Can "infinite" values be used in regression?


I am analyzing a series of plots along a recovery gradient, using "time since disturbance" as a continuous variable. I want to see how certain environmental variables change with time since disturbance and was thinking of using regression - however I also have plots that were never disturbed, so their time since disturbance is basically infinite. Is there a way to include these "infinite" values in the same regression? If not, is there a better way to compare undisturbed plots to plots experiencing a range of different recovery times?

been looking at stats textbooks without much luck - any suggestions appreciated!
essentially your question needs a little cudgeling to be well posed in a statistics framework. You have to think about what all this means and then ultimately you come to the conclusion that somethign silly is afoot.

So you want one predictor variable is that correct? You want to predict multiple environmental variables from the single time since disturbance variable? Out side of statistical significance this ends up equivalent to regressing them all seperately unto time since disturbance. Think carefully on this. You may want to predict time since disturbance from multiple environmental variables. A different problem.

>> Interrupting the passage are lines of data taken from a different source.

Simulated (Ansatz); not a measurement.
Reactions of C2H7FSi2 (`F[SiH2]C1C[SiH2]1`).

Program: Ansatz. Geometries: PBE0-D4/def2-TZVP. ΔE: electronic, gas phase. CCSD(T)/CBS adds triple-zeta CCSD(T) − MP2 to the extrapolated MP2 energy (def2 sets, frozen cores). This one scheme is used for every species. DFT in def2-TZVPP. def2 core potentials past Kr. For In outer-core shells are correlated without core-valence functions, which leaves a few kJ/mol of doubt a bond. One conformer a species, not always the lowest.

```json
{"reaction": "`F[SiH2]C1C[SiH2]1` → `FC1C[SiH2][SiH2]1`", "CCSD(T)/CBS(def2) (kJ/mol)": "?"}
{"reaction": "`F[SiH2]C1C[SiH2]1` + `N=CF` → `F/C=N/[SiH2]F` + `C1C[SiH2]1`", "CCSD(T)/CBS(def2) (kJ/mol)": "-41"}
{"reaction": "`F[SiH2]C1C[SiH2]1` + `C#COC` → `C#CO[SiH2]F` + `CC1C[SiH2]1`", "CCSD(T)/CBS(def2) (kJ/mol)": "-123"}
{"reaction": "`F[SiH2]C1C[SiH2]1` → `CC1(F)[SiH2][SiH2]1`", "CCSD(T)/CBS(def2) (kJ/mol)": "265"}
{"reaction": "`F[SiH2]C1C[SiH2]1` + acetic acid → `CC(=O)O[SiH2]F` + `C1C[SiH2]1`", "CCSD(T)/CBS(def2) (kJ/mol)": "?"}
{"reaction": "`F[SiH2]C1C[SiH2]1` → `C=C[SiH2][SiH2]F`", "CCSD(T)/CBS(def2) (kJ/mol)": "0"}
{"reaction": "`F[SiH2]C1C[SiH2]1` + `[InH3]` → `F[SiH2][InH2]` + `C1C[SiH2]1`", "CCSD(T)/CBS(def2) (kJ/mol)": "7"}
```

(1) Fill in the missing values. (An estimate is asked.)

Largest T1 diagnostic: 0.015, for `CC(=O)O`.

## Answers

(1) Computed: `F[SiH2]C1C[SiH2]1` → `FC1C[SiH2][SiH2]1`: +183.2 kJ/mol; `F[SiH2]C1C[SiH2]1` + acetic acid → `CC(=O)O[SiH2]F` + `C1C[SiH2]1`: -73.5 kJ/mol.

Now suppose that you want to predict, as you say, the ENV (environmental vector) by TSD (time since disturbance). You are concerned with how to treat "never disturbed". Regression is perfectly fine with "catagorical predictor variables". In this case you would code a 1 or 0 in that predictor variable, and then code 0 for the time since disturbance if it has never been disturbed. (the reason why the latter becomes clear next).

But note, theres a "thing" about catagorical variables in linear regression that arn't interacting with anything else. They are like shifting the intercept of your regression line when they are present. Essentially the coefficient associated with the existance of the variable codes for the amount to shift. Easily interpreted as two different regression lines: one when never been disturbed is true and one when it is not true. Same result.

But here is the interesting part. Your model is now
ENV = b_0 + b_1 * TSD + b_2*NBD + error
where NBD is never been disturbed 1 or 0. But TSD is always 0 when NBD is 1. And you realize that this all boils down to predicting the population mean for everything that has never been disturbed as a straight horizontal line: an average of everything fitting that case.

And that makes sense as there is nothing in what you said that would predict for a change in environmental variables when they have never been disturbed beyond the fact that they have never been disturbed and error.

So essentially this is all there is unless you are going for for a more elaborate statistical statement.

J. Rounds
Thank you for the explanation, I think I understand: it is possible to add a new categorical variable (NBD) into the regression but it would basically separate the plots that have never been disturbed into a second, horizontal regression line. This doesn't sound like this would be useful, since my intention is to compare the plots that have not been disturbed to the disturbed ones, to try and answer the question of how much recovery time is necessary for environmental variables in the disturbed plots to reach the same levels as in the never disturbed plots. Sounds like it would be a better idea to split the disturbed plots into categories (short, medium and long time since disturbance) and use an ANOVA to compare to the never been disturbed plots.

Thanks very much!
That is a method, but I am starting to think what you might be interested in posing is an ANCOVA.

The difference is you dont toss out the information from the continous variable. In ANOVA you are essentially averaging across your catagories and asking if the means are different. If the truth is something different than that then you have tossed out something valuable.